Uberdata: Mapping the San Franciscome
What up humans?! Bradley Voytek here again to talk some networks and neuroscience at you in today’s edition of #uberdata.
In this post I map San Francisco’s “flow” and look at where people go and when. For example:
* Where do men or women go on weekend nights?
* Where are San Francisco’s iPhone users hanging out?
* Where do people work and play?
Lately a surprising number of people have asked me what the hell a neuroscientist is doing working with Uber.
Other than the fact that the people are amazing and the problems are challenging, believe it or not there’s a lot of overlap in terms of the technical skills required to solving problems in both domains. One of the new tricks I learned with Uber’s head of engineering Curtis Chambers was a project with my wife (that is currently under peer review) to automatically create a map of the brain’s networks.
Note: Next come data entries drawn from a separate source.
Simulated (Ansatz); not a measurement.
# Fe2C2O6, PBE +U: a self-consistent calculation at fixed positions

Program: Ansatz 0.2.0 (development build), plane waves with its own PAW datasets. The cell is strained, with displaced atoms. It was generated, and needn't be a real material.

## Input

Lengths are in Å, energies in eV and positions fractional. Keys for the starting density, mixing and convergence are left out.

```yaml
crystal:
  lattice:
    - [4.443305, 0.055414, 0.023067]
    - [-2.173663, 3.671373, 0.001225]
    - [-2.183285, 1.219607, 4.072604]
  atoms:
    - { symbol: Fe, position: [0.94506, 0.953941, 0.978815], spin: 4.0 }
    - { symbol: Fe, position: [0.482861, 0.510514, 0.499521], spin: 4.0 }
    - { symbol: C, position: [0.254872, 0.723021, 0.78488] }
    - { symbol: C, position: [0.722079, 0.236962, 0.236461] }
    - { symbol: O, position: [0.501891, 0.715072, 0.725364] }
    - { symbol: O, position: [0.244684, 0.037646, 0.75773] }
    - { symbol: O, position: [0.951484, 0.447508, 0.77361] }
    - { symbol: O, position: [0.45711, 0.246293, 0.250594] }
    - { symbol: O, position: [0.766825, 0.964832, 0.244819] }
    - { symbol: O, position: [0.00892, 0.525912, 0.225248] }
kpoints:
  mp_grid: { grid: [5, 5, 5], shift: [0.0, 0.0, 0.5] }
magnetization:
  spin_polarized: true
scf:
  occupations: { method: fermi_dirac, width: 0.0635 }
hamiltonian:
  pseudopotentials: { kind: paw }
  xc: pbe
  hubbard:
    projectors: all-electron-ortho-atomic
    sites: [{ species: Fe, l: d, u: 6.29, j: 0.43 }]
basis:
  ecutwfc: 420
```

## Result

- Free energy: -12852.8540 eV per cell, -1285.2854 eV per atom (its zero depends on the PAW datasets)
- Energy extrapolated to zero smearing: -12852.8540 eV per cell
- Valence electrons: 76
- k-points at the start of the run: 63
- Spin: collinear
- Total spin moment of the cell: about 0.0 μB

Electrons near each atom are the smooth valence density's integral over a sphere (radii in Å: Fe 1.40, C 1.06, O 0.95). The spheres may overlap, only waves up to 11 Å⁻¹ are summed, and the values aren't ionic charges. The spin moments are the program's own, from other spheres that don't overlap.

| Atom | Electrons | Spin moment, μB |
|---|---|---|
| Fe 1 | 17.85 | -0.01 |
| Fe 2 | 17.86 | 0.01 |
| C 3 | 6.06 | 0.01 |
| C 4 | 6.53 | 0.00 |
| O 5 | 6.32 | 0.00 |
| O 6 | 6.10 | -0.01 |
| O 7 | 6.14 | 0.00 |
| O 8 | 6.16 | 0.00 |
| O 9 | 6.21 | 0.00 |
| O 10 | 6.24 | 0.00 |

I can translate some of those skills back to Uber to see how our riders flow from one part of San Francisco to another.
Here are San Francisco’s location networks, showing the probability that a ride starts in one neighborhood and ends in another.
There’s a lot of information in this image, so I’ll walk you though it. You can explore the full-sized map in more detail here.
What you’re seeing are 35 of San Francisco’s neighborhoods outlined in grey. At the centroid of each neighborhood I’ve plotted a circle, the size of which represents the proportion of rides that flow into that neighborhood. The circles are colored according to which statistically-identified subnetwork they belong. Every neighborhood that sends a ride out has a line of the same color as the source neighborhood connecting it to its destination. The weight of each line represents the proportion of rides that go from the source neighborhood to its target. Technically speaking this is a weighted digraph.
Haha okay, okay, let’s clear up some of that clutter and look at this differently.
If instead we look at the raw number of rides moving between neighborhoods you’ll see that the map looks very different. Now almost all the action is going on between neighborhoods in a radius around downtown.
39% of all SF Uber rides move between just 6 neighborhoods:
* Financial District
* Western Addition
This tells you a lot about San Francisco and about Uber. “Like what?” you might be saying.
Well, statistically speaking, SoMa is the main hub of San Francisco in that it has largest node strength (instrength + outstrength).
More simply: people are more likely to catch a ride into or out of SoMa than any other neighborhood. They are also more likely to stay within SoMa than any other neighborhood.
What starts in SoMa has a 17% probability of staying in SoMa. That’s not as catchy as Vegas’ slogan, but it’s more accurate.
SoMa is part of a larger, more diffuse subnetwork that includes Potrero Hill, the Mission, the Castro, Noe Valley, Western Addition, Haight-Ashbury, Twin Peaks, Bayview, and Parkside. This means that those neighborhoods are all more likely to send rides between one another than they are to send rides to neighborhoods outside of their subnetwork.
Enough rambling. Let’s get to the good stuff.
What else can we learn? What about that more interesting thing I said at the beginning about where men and women hang out? Where the ladies at?
Well first, we need to devise a way to statistically assess whether there are more women in a neighborhood than we’d expect. How?
The easiest way is to work from the assumption that there are no differences in the way populations are distributed, and then from there find neighborhoods where that assumption fails.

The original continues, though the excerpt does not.